2) He has invited a variety of Baptist state convention workers and other leaders to ride on the bus for a dialog sessions in their respective states.

3) He wants to build a unity of purpose for evangelism in the SBC by generating anticipation and preparation for the official launch of the Everyone Can campaign at the SBC’s annual meeting in Nashville next June.

Recapping various aspects of the bus tour thus far, Welch related observations about members of the secular press from news organizations like CNN, the Associated Press, PBS, the Boston Globe and the Orlando Sentinel who have been on the bus or have followed him as he shares the Gospel on the street.

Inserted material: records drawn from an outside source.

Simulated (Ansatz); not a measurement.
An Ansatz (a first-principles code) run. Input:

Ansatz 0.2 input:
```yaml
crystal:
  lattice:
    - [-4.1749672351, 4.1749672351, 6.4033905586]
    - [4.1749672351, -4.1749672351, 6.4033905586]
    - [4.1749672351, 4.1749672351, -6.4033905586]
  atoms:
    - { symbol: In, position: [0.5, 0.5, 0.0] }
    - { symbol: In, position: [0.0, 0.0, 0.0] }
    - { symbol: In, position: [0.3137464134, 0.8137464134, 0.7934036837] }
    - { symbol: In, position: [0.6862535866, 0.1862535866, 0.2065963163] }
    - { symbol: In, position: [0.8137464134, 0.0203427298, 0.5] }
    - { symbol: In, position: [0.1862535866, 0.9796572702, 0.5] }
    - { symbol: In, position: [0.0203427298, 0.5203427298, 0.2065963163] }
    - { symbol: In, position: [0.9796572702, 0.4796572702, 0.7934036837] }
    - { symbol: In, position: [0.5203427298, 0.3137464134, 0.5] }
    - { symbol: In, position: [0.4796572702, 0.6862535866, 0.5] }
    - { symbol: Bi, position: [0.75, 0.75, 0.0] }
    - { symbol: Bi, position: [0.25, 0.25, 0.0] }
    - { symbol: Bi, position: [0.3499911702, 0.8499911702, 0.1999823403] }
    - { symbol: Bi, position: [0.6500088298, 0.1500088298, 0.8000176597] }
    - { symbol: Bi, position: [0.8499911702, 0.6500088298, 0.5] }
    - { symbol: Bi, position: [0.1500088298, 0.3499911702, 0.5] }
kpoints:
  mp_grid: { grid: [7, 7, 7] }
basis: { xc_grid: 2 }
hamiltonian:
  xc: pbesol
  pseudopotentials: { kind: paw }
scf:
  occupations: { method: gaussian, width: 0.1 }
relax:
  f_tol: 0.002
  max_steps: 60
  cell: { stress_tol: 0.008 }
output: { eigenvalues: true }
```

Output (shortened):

Many of the secular reporters at the tour’s stops first approach with yawning disinterest, Welch said. They tell him that Christianity had its day in the 1940s, ’50s and ’60s. “‘But you’re going down now, and you’re going out,’” Welch recounted. The secular reporters view the SBC as not “just an endangered species,” but as one “on the way to certain extinction.”

“But, there is a pivot point where everything changes, and that’s when we leave the church and go to the streets and go to the people,” Welch said, referring to the personal witnessing efforts after each rally.

“Their eyes pop open. They can’t believe what they’re seeing.” Welch quoted from an article in a New England newspaper that said of him, “Within minutes, the president of the Southern Baptist Convention had demonstrated how quickly regional barriers to his conservative theological message could be cleared.”

Contrary to what some secular reporters initially may think of the SBC and Welch’s efforts, “Everything they said couldn’t happen … was cleared in one leap, and all of a sudden we’re having a divine encounter with somebody on the doorstep,” Welch said.

“One of those hard-core reporters backed up and said, ‘This really is different, isn’t it?’” he said.

Welch also listed three observations he has gleaned so far on his nationwide tour. He asked those attending the Executive Committee meeting to stand if they came to Christ in a church smaller than 1,000 members. A vast majority of the audience stood.

Welch said those standing represent the small and medium-sized churches in the SBC.

“That is bone of your bone, and flesh of your flesh, and heart of your heart. That is the soul of this convention. And we need to reclaim the point of celebrating those churches, encouraging them and supporting them, and praying their tribe will increase to the glory of God. That’s who produced you!” Welch exclaimed.

“We’ve got to see the church not as a fort but as a forward operational base,” said Welch in making his second observation. “We can no longer allow this thinking that people have to come to our church in order to get the Gospel or their life to be changed.

“That facility-based evangelism approach is going to drain the blood out of us and kill us off,” he said.

Welch’s third observation is that the SBC “must immediately achieve unity of purpose for evangelism. We cannot wait any longer. We have got to get serious about it and put our shoulder and heart to this wheel.”

If Southern Baptists do not achieve this unity in evangelism, “Our own inactivity will prove the press to be prophets. That is unthinkable to me. I do not have any part in that. I am not buying into that,” Welch said, “And you are not either.”

Welch highlighted several other aspects of the tour and hinted at a few things he has in store for the 2005 SBC annual meeting in Nashville before concluding his 50-minute speech.

“Oh, by the way, your box of chocolates,” he said, holding up a small box of chocolates identical to ones each Executive Committee member had been given.

“Life is like a box of chocolates,” Welch says at every rally, quoting from the movie, “Forrest Gump.” “Southern Baptists are also like a box of chocolates,” he told Executive Committee members. Even though the wrappings and flavors are markedly different, Welch said Southern Baptists are “all overwhelmingly delightful.”

Welch said, “You know, chocolates are really at their best when they’re out of the box. In fact, chocolates will ruin if you leave them in the box too long.

“It’s your box of chocolates. What are you going to do with them?” Welch asked.

As Welch was seated, the audience signified their appreciation for his remarks with a standing ovation.

The Everyone Can road tour leaves Nashville Wednesday evening, Sept. 23, and the continental U.S. part of the tour concludes in Tacoma, Wash., on Oct. 5. From there Welch goes airborne to Canada, Alaska and Hawaii from Oct. 5-8.